On using machine learning to identify knowledge in API reference documentation

1. Does the paper propose a new opinion mining approach?

No

2. Which opinion mining techniques are used (list all of them, clearly stating their name/reference)?

k-NN and SVM. RNN with an LSTM layer

3. Which opinion mining approaches in the paper are publicly available? Write down their name and links. If no approach is publicly available, leave it blank or None.

None

4. What is the main goal of the whole study?

to study how well simple machine learning for text classification, without additional feature engineering or advanced natural language processing (NLP) techniques, can identify 12 knowledge types

5. What the researchers want to achieve by applying the technique(s) (e.g., calculate the sentiment polarity of app reviews)?

to classify texts into 12 different knowledge types

6. Which dataset(s) the technique is applied on?

CaDO dataset created by Maalej and Robillard: https://cado.informatik.uni-hamburg.de and a new Python dataset consisting of 100 API documentation pages

7. Is/Are the dataset(s) publicly available online? If yes, please indicate their name and links.

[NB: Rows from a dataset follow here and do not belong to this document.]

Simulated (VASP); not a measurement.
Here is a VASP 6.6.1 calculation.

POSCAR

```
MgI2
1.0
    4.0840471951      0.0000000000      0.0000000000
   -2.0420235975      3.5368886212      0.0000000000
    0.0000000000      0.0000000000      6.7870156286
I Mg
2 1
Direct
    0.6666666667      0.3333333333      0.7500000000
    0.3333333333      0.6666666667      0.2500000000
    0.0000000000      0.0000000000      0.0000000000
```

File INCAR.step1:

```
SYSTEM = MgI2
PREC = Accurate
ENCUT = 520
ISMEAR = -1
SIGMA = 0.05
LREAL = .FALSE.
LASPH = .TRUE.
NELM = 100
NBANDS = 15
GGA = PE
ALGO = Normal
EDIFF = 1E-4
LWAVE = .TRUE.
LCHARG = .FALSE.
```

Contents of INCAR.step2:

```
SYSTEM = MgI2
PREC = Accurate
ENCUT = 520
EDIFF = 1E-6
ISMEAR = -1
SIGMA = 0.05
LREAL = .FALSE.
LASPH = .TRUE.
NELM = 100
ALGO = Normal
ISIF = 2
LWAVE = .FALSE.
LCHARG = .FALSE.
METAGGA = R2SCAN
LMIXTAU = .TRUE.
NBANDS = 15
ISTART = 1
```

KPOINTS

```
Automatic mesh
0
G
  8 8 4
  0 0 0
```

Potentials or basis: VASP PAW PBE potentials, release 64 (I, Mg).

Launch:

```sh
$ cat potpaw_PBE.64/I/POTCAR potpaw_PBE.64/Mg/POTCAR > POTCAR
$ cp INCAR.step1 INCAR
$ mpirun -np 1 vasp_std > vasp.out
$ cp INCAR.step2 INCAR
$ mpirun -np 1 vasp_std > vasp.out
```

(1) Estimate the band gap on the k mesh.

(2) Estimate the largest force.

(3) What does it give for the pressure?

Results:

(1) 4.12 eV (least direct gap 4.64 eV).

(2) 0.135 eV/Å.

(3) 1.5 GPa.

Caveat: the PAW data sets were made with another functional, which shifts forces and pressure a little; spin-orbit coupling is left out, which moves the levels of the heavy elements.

https://doi.org/10.5281/zenodo.3265783

8. Is the application context (dataset or application domain) different from that for which the technique was originally designed?

retrained

9. Is the performance (precision, recall, run-time, etc.) of the technique verified? If yes, how did they verify it and what are the results?

yes with AUPRC, RNN identifies eight types more accurately than traditional machine learning. When considering multiple knowledge types at once (i.e., multi-label classification), RNN outperforms traditional machine learning approaches

10. Does the paper replicate the results of previous work? If yes, leave a summary of the findings (confirm/partially confirms/contradicts).

No

11. What success metrics are used?

N/A

12. Write down any other comments/notes here.

-